The Black Phone 2 would be a fantastic standalone movie, but its strange role in a preexisting franchise makes for an unsatisfying sequel.
The Black Phone told the story of Finney Blake (Mason Thames), a young boy who is kidnapped and held captive by a man known only to viewers as The Grabber (Ethan Hawke). The Black Phone 2 shows the return of The Grabber’s revenge-seeking spirit.
The movie does fairly well in terms of scare-factor and has a reasonably interesting plot; however, it does not completely make sense lined up with the original film.
The first movie was scary because it was realistic with a pretty tame amount of supernatural elements, a lot of which could even be explained away as the delusions of a boy trapped in strenuous circumstances. But the sequel presents a storyline completely based on expanding the previous supernatural elements to an unnecessary extent.
In many scenarios, the increasing intricacy of the plot is a natural development as time progresses, but the complexity this sequel displays does not even compare to that of the first film. It creates contradictions with the seemingly established rules surrounding the extent of the powers the dead have. The Grabber receives a major power up post-mortem that no other dead character has.

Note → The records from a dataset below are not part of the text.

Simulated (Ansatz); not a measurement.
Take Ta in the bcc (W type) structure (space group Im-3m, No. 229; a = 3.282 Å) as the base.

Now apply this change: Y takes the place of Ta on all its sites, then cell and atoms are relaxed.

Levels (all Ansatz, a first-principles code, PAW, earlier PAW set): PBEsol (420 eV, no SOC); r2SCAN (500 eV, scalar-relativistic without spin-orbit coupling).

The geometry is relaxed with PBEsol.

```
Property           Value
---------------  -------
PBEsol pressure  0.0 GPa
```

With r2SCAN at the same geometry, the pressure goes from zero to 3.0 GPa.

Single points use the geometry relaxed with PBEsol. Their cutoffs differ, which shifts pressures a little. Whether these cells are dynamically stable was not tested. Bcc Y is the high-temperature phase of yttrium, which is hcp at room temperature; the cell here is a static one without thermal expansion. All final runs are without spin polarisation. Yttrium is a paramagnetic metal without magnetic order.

Aside from the supernatural elements, there are plenty of other plot points that seem out of place in the storyline, the primary one being Finney and his sister trying to find the identity of The Grabber. It doesn’t make sense that they are still trying to find out who the kidnapper is years later, given the way that the initial movie ended with his death, that they know the villain’s brother, and how the police originally had been on the scene to make sense of the case.
The Black Phone 2 is overall an unnecessary sequel that did not fit well with the initial film.